In the meantime, I meet people in media and marketing who are absolutely loving GenAI. Which brings me to Generative AI 3D models. Some amazing stuff happening in this area. Many of these GenAI 3D models combine methods like Gaussian splatting, diffusion models, Neural Radiance Fields (NeRF.) Here’s the latest on GenAI 3D models.

Real-world scenes reconstruction in 3D. Researchers at Google & Columbia Uni, just introduced ReConFusion: a new NeRF model that reconstructs real-world scenes from a few images. The model regularizes a NeRF-based 3D reconstruction pipeline at novel camera poses beyond those captured by the set of input images. ReconFusion beats previous NeRF models. Checkout paper and watch the video demos: ReconFusion: 3D Reconstruction with Diffusion Priors.

3D scenes generation without domain limitations. Until recently, 3D scene AI Gen models, limited the target scene to a specific domain, primarily due to their training strategies using 3D scan dataset. LucidDreamer is a new domain-free scene generation pipeline that fully leverages the power large-scale diffusion models. Checkout the paper, code and demos: LucidDreamer: Domain-free Generation of 3D Gaussian Splatting Scenes.

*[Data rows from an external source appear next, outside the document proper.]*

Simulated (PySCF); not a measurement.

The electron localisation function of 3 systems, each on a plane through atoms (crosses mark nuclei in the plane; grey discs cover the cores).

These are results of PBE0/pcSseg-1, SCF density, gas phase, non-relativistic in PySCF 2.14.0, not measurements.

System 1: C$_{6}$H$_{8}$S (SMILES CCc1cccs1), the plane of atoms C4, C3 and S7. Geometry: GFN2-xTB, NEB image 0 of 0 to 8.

Articulated 3D reconstruction from one video. Existing methods for articulated 3D generation are expensive because they require a lot of work from domain experts, and template-free learning methods that use e.g. monocular video require full coverage of all viewpoints of the subject in the input video. DreaMo is a new Gen AI model that solves those issues. Checkout the paper and code: DreaMo: Articulated 3D Reconstruction From A Single Casual Video, and the demo video below.

Generation of photo-real human models. Efficiently rendering realistic photo-real human models and the required rasterisation pipeline is challenging and expensive. In this paper, a group of researchers just introduced HiFi4G, an explicit and compact Gaussian-based approach for high-fidelity human performance rendering from dense footage. Checkout the paper and watch the awesome video demo: HiFi4G: High-Fidelity Human Performance Rendering via Compact Gaussian Splatting.

Generating high quality, animated human avatars. Meta AI researchers just introduced Relightable Gaussian Codec Avatars, a method to build high-fidelity relightable head avatars that can be animated to generate novel expressions. The geometry model based on 3D Gaussians can capture 3D-consistent sub-millimeter face details of the avatar. The model can be efficiently relit in real-time under both point light and continuous illumination. Checkout the paper and watch the amazing demos: Relightable Gaussian Codec Avatars.

AI activities for the w/e. I love this collaborative, community game project: How (not) to get hit by a self-driving car. Can an AI detect you on the street? If you win you have a dilemma: either train the AI or not. Every player’s win generates vital data that exposes the inability of the AI to detect pedestrians and highlights the flaws of AI, which could potentially be used to improve self-driving cars in the future.